Legal provision for Protection of transgender from sexual assault
The issue before the Supreme Court is that penal provisions that make a person liable for sexual crimes or assault or harassment does not include transgender as victims in that category. No provision has been made to protect transgenders against sex crimes.
Plea raised for penal laws to protect transgender from sexual assault
Plea has been raised before the Supreme Court of India that there are no penal provisions in cases of sexual assault against transgenders. It is stated that although transgender people are declared as ‘third gender’ yet no law has been enacted to protect them against sexual assault.
Neither IPC nor any other criminal law provides offences against transgender, transsexuals etc. Constitutional validity of certain clauses of Section 354A is also challenged that it excludes transgender victims of sexual harassment.
The apex court has asked the government to respond to the plea so as to ensure equal protection.

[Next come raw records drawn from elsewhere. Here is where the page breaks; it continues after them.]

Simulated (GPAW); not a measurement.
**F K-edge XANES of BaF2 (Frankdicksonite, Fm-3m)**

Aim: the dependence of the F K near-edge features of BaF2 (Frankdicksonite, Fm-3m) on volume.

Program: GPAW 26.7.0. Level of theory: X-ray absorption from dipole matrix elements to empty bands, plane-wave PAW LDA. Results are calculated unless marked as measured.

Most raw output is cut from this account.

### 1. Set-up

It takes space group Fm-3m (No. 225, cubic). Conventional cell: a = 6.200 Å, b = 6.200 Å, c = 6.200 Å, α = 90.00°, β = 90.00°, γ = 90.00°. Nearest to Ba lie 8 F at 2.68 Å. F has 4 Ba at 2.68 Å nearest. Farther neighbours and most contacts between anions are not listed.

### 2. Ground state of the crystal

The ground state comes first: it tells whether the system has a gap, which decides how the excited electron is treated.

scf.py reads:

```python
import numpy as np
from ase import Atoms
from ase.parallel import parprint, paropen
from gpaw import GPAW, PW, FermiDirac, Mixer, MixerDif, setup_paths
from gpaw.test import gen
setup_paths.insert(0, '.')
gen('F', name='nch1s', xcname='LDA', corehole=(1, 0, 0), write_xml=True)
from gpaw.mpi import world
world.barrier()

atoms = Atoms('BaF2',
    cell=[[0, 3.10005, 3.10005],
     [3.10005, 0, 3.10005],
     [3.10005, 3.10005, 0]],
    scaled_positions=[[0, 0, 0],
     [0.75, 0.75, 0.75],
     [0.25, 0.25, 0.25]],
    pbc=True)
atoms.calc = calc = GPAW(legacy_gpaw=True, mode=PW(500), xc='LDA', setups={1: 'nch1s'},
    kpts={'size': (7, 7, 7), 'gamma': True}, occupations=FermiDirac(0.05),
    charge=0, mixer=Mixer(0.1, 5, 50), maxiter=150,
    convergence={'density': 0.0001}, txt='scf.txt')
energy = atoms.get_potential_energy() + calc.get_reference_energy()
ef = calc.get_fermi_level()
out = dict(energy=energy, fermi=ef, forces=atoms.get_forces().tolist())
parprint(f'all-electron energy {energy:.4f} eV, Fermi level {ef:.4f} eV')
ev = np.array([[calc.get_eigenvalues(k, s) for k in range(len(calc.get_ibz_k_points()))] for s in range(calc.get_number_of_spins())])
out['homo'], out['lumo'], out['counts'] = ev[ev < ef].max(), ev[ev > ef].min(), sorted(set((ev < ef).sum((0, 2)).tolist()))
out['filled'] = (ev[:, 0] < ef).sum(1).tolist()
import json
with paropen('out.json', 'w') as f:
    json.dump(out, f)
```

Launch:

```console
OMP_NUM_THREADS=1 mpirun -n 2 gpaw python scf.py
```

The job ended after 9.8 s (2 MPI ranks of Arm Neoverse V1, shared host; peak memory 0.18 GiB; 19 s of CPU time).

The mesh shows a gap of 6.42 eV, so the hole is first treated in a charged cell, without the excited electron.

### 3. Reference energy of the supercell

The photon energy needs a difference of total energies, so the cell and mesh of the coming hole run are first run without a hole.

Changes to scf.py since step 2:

Laws supporting transgender
Articles 14, 15, 16, 19, 21 of the Indian Constitution provides equal treatment and rights against discrimination on grounds of race, caste, religion, community, gender etc. Article 21 protects rights to life and liberty and provides right to live with dignity to every person irrespective of their gender.
Transgender Persons (Protection of Rights) Act, 2019 prohibits any kind of discrimination based on sexual orientation and gender identity.
The Transgender Persons (Protection of Rights) Rules, 2020 protects rights of transgender people by granting them recognition and making provisions for their welfare. It provides for issuing identity certificate to transgender persons, provides for equal opportunities in employment, safe working environment and that there must not be any kind of discrimination in employment matters.
Whether penal provisions under IPC applies to transgender victims
Section 8 of IPC, provides definition of gender as- “the pronoun he and it’s derivative are used of any person whether male or female” Thus, it does not include, transgender persons.
Similarly Section 10 provides that, ‘man’ denotes a male human being of any age; ‘woman’ denotes a female human being of any age.
This makes it clear that the penal provisions under IPC do not protect the interest of transgender. The same thing applies to other legislation too.
Important judgments on transgender
Naz Foundation v. Government of NCT Delhi, known as Naz judgment declared Section 377 of IPC as unconstitutional stating it to be violative of Article 14, 15 and 16 of the Constitution.
KS Puttaswamy v. Union of India- Right to privacy was declared as fundamental right and integral part of Article 21 and it was extended to every individual irrespective of their gender and sex thus including LGBTQ also.
NALSA v. Union of India- The Supreme Court declared transgender individuals as ‘third gender’ under the Indian Constitution.
In Navtej Singh Johar v. Union of India, Section 377 of IPC, decriminalized consensual sexual acts if persons are above 18 years of age and competent to give their consent.
Arun Kumar v. Inspector General of Registration, Tamil Nadu- In this case, the Madras High Court held that under Hindu Marriage Act, bride includes trans women also.